The solution was to set up multiple paths to the Snowflake Data Platform that would be used in different conditions. The key insight was when the architects involved realized that the users who were outside the corporate networks were never handling sensitive information in an unmasked form. Since the real information—and therefore the real risk—was not being exposed, the out-of-the-box Snowflake networking protections more than met the customer's minimum network security policies for non-protected information. Most of their users were able to use default networking for consuming reports and other information in the field.
Where there was data loading, unloading, and large scale analytics going on that did handle sensitive information in its unmasked form, the organization leveraged two extra controls in combination. First, they used Snowflake built-in Network Policies to lock down all the service account users doing this work so that they could only communicate from their cloud private networks where all the processing was taking place. Second, they integrated these communications with their CSP's private networking features to ensure that the channels were all point-to-point and client-side initiated.
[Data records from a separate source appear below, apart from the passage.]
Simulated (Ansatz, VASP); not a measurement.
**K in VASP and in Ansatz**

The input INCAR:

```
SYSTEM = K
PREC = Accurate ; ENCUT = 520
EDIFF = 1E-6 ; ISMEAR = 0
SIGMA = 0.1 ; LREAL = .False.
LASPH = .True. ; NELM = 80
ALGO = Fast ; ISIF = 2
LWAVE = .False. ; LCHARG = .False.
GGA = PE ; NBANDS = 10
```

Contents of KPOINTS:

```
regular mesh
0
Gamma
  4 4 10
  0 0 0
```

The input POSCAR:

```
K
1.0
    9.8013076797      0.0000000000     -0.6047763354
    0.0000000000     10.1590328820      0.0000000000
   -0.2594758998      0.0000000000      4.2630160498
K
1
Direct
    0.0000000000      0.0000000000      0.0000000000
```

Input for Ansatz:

Certain users had access that straddled the barrier between information in its masked and unmasked forms. The most challenging was the growing number of data scientists this organization was supporting. These users would design models and do engineering on masked data, but then do large scale training and apply their work using unmasked data. Because they needed to move between two network contexts, they would use their personal accounts with the same network connectivity as all other users in the field. But they also had to access service accounts that were restricted to running server-side using CSP private-networking integrated networking. To access these accounts, they used VPN connectivity to connect to systems running in their CSP private networks. Other users that also needed both sets of access used similar approaches.
Network access control is an important tool you can use as a part of securing access to Snowflake.